W3C home > Mailing lists > Public > w3c-sgml-wg@w3.org > April 1997

addressing into char content with xml-link

From: Paul Grosso <paul@arbortext.com>
Date: Thu, 10 Apr 1997 20:04:57 -0700
Message-Id: <3.0.32.19970410164725.006b6e50@pophost.arbortext.com>
To: w3c-sgml-wg@w3.org
In discussions with others over that last couple days, I've come
to the conclusion we should consider added to xml-link the capability
to address into data character content (aka dataloc).

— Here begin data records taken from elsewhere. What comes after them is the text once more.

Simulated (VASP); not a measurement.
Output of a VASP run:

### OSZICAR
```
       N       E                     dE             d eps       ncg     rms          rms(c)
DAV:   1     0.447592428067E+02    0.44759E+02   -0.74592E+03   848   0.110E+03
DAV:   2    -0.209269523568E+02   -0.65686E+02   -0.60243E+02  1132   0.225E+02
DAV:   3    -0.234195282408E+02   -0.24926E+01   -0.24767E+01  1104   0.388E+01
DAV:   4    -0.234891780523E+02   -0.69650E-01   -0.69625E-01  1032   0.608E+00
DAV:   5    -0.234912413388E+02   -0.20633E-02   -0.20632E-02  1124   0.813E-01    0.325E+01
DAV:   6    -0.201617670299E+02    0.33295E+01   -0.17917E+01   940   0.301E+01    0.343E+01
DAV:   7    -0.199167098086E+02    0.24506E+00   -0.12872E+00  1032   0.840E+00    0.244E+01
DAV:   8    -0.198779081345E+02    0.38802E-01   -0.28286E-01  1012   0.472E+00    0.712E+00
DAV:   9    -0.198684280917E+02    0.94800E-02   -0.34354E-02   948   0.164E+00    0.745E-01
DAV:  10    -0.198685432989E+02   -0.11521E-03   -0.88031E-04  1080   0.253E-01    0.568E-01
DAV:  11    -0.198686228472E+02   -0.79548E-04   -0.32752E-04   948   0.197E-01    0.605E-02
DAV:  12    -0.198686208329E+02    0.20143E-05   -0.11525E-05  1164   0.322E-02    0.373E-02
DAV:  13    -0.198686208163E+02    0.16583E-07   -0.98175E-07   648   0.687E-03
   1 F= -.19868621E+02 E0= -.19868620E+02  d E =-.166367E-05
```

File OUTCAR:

The requirement I see is that users will expect an interface that
allows them to highlight some text in one document, highlight some
text in a second document, and make a link from one to the other.
If the target is a three word phrase in the middle of a very long
paragraph element, making the entire paragraph the target is unacceptable.
(Imagine if the application is one in which a reviewer of a document is
pointer out misspelled words--targeting the entire paragraph is unacceptable.)

I understand the difficulties in counting, and I understand the desire
to avoid specifying a grove plan in the XML spec, but I think we need
to try something.

Considering the 970331 lang spec and the 970406 link spec, what follows
is a concrete suggestion to start things off (numbers in brackets are
production numbers in the indicated spec).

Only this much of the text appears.